Decoding Your Eggs
What's the difference between pasture raised, free range, and organic and what's that weird number on the side of your egg carton? Lisa Steele Helps demystify egg buying.
Of all the foods in the world, it seems that eggs are the most personal order. People have a clear preference as to how they want their eggs cooked: Poached, egg white omelet, over easy — there are almost as many different ways to eat an egg as there are chickens.
As author of several books on eggs and the Fresh Eggs Daily site, fifth generation chicken keeper Lisa Steele has an opinion about people’s egg opinions. “I think eggs are so simple and basic on the surface, but they’re very scientific. One little tweak can change so much. That’s why you can have two people side by side making eggs and the results can be so different,” she says.
Steele says the best approach to cooking eggs is the simplest. “From poaching eggs to frying them, I’ve tried every method. People make it so hard, but it would be easier if everyone used super-fresh eggs.”
For instance, Steele says that many people are intimidated by poaching an egg. They’ll purchase gadgets or look for tricks like adding vinegar or whipping the water into a vortex (which she does simply because she finds the swirling water “mesmerizing”). Her instructions are way easier: “I just take a super fresh egg and drop it in water. Turns out great every time.” Steele explains that as eggs get older, tiny bits of air get into the shells and the whites begin to change. They’re still perfectly good to eat for weeks, but cooking results aren’t as beautiful.
Obtaining super fresh egg sounds super easy, right? It turns out it’s a little more complicated than you think if you’re not raising your chickens or having some farms nearby.
If you’re purchasing eggs at the market, there are many buzzwords to decipher — and an expiration date on the package doesn’t tell you where or when the eggs were packaged. Thankfully, Steele is here to help demystify all the egg carton content.
Steele says that words like farm-fresh and local can be misleading. “I think a farm can be within 400 miles to be considered local,” she explains.
And cage-free means next to nothing if you’re concerned about the welfare of the hens laying your eggs. “It just means that the chickens aren’t in tiny cages. But they’re still in a barn and they may never see the light of day,” she says.
Free range allows chickens to have access to the outdoors from their barns through a door, “but a high percentage of chickens never find that door,” says Steele, who recommends seeking out certified humane pasture-raised eggs. “Pasture-raised chickens are outside from sunrise to sundown,” she explains.
Steele says pasture-raised chickens spend their days scampering on grassy dirt, getting sun, and foraging for bugs. “Certified humane also sets down requirements on how often they’re fed and watered, and what shelter they should have from the elements.” They’re also provided with a minimum of 108 square feet per bird to roam in (about the same size as a small cruise ship cabin).
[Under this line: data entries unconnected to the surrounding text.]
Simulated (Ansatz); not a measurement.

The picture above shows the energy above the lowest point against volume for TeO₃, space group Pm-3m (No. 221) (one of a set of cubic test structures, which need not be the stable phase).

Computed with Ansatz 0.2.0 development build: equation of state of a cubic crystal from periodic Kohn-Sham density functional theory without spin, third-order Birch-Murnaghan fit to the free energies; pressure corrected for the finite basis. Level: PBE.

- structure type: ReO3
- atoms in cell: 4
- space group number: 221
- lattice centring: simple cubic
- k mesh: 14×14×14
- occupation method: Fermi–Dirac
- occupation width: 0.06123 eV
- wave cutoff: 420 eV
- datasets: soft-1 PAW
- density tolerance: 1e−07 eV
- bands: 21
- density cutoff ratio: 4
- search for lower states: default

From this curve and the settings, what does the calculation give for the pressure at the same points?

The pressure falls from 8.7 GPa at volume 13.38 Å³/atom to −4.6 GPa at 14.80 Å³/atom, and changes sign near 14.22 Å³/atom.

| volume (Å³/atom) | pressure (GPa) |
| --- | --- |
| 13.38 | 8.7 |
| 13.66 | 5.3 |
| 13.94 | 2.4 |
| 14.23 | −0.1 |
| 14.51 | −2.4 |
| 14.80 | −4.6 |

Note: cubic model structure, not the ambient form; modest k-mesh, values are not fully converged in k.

Steele says that when you see organic on your egg carton, it’s more about what the chickens eat than the egg — “Organic speaks to the feed they’re eating. All eggs are antibiotic and hormone free.” That said, when you combine pasture-raised, certified humane, and organic on a carton, you’re off to a good start when choosing eggs.
At this point in our interview, I ran to my fridge to get my carton of eggs out. To my delight, they were marked pasture-raised, certified humane, and organic (and cost $5.99 at Whole Foods Market, so not bad). One question remained: Are they super fresh?
Though there was a “sell by” date marked on the carton, Steele says there’s a better way to tell if your eggs are super fresh: look on the side of the carton for another number, which will tell you the exact date the eggs were placed in the carton for delivery to your store. Mine started with 131. “131 is the 131st day of the year, so May 11 is when they were put in the carton,” she says, noting that two weeks is the oldest you want to look for. “At two weeks, the egg will start to disintegrate. Two weeks is still fresh — just not super fresh.”
Steele also says to look for the Plant Number on the egg carton to find out how many miles your eggs traveled to get to you. The code, assigned by the USDA, is a four-digit number on the carton that starts with a “P” or “G”. You can then Google that number to find out where the eggs were packed, washed, and graded. “I live in Maine and we found a carton of eggs from Florida,” she says.
Why are these simple facts coded and difficult for consumers to find out? Steele doesn’t have the answer. “when I first wrote a blog about this, it was featured on Dr. OZ, and I thought it would change the industry — but it didn’t.”
If you have the space, you can always raise chickens, like Steele does. She says a typical backyard hobbyist can start with five to ten chickens. “I hear Costco is selling a coop with a shed attached. You need to feed and water the chickens and you’re good to go,” she says.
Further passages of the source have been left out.